Russia has been in the news just about every day this year.
The top news story recently involves Russia’s involvement in the 2016 Presidential elections, which was highlighted in a Jan. 6 report issued by the Office of the Director of National Intelligence.
The declassified version of the report, entitled “Assessing Russian Activities and Intentions in Recent U.S. Elections,” included an analytic assessment drafted and coordinated by the Central Intelligence Agency, Federal Bureau of Investigation, and the National Security Agency.
“We assess Russian President Vladimir Putin ordered an influence campaign in 2016 aimed at the U.S. presidential election,” the report stated under its Key Judgments section.
Even though the primary focus of the report focused on the presidential election and the political process, it also included Russian influence on U.S. energy policy, including running “anti-fracking programming, highlighting environmental issues and the impacts on public health. This is likely reflective of the Russian Government’s concern about the impact of fracking and U.S. natural gas production on the global energy market and the potential challenges to Gazprom’s profitability.”

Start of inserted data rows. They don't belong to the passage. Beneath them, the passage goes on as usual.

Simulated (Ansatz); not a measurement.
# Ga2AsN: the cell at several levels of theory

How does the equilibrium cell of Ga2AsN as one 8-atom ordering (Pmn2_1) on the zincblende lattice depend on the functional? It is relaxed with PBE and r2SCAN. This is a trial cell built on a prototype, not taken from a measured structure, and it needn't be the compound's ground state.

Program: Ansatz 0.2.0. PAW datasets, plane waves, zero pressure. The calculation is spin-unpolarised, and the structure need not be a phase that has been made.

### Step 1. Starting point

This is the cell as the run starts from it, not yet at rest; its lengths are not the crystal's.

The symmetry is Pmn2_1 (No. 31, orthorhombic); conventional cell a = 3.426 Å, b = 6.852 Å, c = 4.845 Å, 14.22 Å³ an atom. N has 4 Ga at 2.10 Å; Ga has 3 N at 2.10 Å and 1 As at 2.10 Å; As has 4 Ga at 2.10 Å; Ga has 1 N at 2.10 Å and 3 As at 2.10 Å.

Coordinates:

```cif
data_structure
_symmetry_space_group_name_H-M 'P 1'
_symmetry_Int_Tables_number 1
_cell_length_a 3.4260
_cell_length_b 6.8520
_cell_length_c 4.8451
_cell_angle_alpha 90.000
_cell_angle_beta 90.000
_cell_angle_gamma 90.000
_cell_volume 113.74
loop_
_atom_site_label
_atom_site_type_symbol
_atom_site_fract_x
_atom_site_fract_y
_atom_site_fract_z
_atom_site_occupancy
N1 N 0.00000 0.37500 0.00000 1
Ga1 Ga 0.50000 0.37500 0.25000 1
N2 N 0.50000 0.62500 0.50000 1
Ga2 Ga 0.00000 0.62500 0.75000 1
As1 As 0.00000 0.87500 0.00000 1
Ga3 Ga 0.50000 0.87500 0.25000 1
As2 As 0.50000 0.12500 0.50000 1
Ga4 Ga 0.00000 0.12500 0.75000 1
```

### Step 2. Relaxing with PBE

Gazprom is Russia’s national oil and gas company.
Now, two members of Congress have sent a letter to the Secretary of Treasury requesting an investigation concerning allegations that Russia has attempted to harm the domestic oil and gas industry by funding environmental groups that seek to eliminate hydraulic fracturing in the U.S. and elsewhere.
House Science, Space and Technology Committee chairman Lamar Smith (R-TX) and energy subcommittee chairman Randy Weber (R-TX) stated in a letter to Treasury Secretary Steve Mnuchin that Russia has tried to “suppress the widespread adoption of fracking in Europe and the U.S.”
“If you connect the dots, it is clear that Russia is funding U.S. environmental groups in an effort to suppress our domestic oil and gas industry, specifically hydraulic fracking,” said Smith.
“They have established an elaborate scheme that funnels money through shell companies in Bermuda,” he said. “This scheme may violate federal law and certainly distorts the market. The American people deserve to know the truth and I am confident Secretary Mnuchin will investigate the allegations.”
Smith said the panel is already conducting oversight into “what appears to be a concerted effort by foreign entities to funnel millions of dollars through various non-profit entities to influence the market.”
Crude oil and natural gas production have increased in the U.S. since 2008 because of new technological developments in drilling, completion, and production techniques from shale. Hydraulic fracturing and horizontal drilling have fueled an “energy renaissance” in the United States, creating more competition between Russia and the U.S. for global energy markets. Exports of liquefied natural gas (LNG), crude oil and petroleum products from the U.S. are in direct competition with Russian oil and gas exports, which accounted for 68 percent of that country’s export revenue in 2013.
Citing news reports and IRS documents, the congressmen requested the investigation into major environmental groups, including the Sierra Club Foundation, League of Conservation Voters Education Fund, and Natural Resources Defense Council, alleging those groups received Russian money to fund their anti-fracking protests.